As a business owner, you wake up each day ready to answer countless calls, but in today’s environment more leaders are getting a new one: do you want to sell your business? Every business owner has a different answer, but with the dramatic increase in business sales and succession activity in 2021, it’s in your best interest to prepare to respond – no matter what your answer is.
Even if your business isn’t for sale yet, knowing what’s involved in a transaction and understanding what buyers value most is a great way to ensure your business can receive the best valuation possible.
What are you really buying or selling?
Buying or selling a business is more than profit margins or gross revenue. It’s about buying or selling the entire company – including its people, brand and assets – all of which contribute to the overall valuation and purchase price. Pay attention to the quality of net working capital, fixed assets, workforce, cash flow and goodwill among stakeholders. Each of these items impacts the overall valuation.
Most interested parties or investment bankers will start by carefully examining your business’ books. If your records aren’t perfect, you’re not alone. However, correcting course right now will pay dividends in the future, should your business decide to sell.
Here are three items many acquiring companies look for:
- Reliable books and records – Requesting 24-36 months of financial records that follow General Accepted Accounting Principles (GAAP) is typical. Companies should minimize divergence from GAAP.

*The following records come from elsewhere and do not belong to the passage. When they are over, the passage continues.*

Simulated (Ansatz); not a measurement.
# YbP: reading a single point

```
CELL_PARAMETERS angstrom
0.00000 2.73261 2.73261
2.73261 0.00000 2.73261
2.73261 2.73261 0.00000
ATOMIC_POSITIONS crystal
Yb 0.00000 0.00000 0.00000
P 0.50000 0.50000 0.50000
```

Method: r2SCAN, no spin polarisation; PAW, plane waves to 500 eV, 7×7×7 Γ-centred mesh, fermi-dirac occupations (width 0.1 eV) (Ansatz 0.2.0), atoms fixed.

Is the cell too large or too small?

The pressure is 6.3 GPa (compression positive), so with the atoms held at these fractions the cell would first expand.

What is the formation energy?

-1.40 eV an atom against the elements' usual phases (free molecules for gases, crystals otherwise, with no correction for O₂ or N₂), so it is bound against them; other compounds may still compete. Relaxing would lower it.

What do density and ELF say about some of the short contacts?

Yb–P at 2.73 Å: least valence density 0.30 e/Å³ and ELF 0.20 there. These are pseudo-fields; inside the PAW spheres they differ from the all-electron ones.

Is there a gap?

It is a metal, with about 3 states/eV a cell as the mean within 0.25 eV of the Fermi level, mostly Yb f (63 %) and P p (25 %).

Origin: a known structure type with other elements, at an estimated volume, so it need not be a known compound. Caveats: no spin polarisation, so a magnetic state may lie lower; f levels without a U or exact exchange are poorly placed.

- Quality of earnings – Reviewing adjustments including one-time items, errors, and related party transactions is the basis of the enterprise value. It will also include a review of items such as on-time payments.
- Net working capital – Taking a look at anything that might take money out of your – and their – pocket, including excess inventory and slow paying customers, is often part of the process.
Existing contracts have an outsized impact on buyers, especially those with change of control provisions. That includes those with employees, vendors, landlords, loan agreements and related party agreements. Obligations to notify third parties of a sale are cumbersome, and as contracts come up for renewal businesses should review them for such clauses that would impede a sale.
Human resources considerations
Workforce and human capital continuity are important when considering a transaction. Businesses should review personnel contracts to ensure no significant changes can happen if the company is sold.
Is the management equity plan designed to keep people in place during the transition? Whether involving cash contributions, vesting or phantom equity, businesses should be prepared to make efforts to keep their best talent on board.
It’s never too early to get started
Selling your business may feel like a complex endeavor, but it is one that has potentially never been more lucrative than in today’s red-hot M&A market. Whether you’re actively planning to sell or considering it in the future, implementing best practices now will create a much smoother process when the phone does ring.